Just what is going on at the U.N. mission in Congo? In May, it was alleged that U.N. peacekeepers and bureaucrats had been sexually abusing the local inhabitants in exchange for food and other necessities. An internal U.N. report found, as reported by The Washington Post, that the abuse appeared to be “significant, wide-spread and ongoing,” involving more than 150 cases of rape, pedophilia and prostitution. Then, just this week, the paper obtained another U.N. report that found “U.N. peacekeepers threatened U.N. investigators investigating allegations of sexual misconduct to bribe witnesses to change incriminating testimony.”

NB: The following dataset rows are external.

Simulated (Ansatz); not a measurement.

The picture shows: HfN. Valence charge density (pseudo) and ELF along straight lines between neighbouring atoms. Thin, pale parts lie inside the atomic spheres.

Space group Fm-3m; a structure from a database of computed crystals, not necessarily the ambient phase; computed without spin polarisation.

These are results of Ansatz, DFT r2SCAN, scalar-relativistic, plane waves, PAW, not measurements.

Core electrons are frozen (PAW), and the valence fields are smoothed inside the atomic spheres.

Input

When the abuse scandal first broke, the United Nations seemed prepared to investigate its Congo mission with the appropriate diligence. But by the time a second U.N. investigative team arrived at the mission in October, it found procedures implemented immediately following the scandal’s relevation “had largely faded away.” So far, the United Nations has sent home at least two Tunisian peacekeepers and a French civilian and suspended a senior U.N. official (with pay, no less). For a case that involves 150 allegations of rape, prostitution and pedophilia, with 68 documented, that’s not much progress. In one instance, investigators found that Moroccan peacekeepers had “spread the word” that a U.N. child-protection advocate looking into the allegations “had better be careful when she went out at night.” Other investigators have received anonymous death threats.
The United Nations is limited in that it has no authority over prosecution of foreign troops who serve as peacekeepers. But that doesn’t explain how things were allowed to progress to such a tragic point, and were then followed upon with incompetent damage control. From all levels of the United Nations’ effort in Congo, there is some explaining to do. This includes the top U.N. peacekeeping official, Jean-Marie Guehenno of France, and Secretary-General Kofi Annan.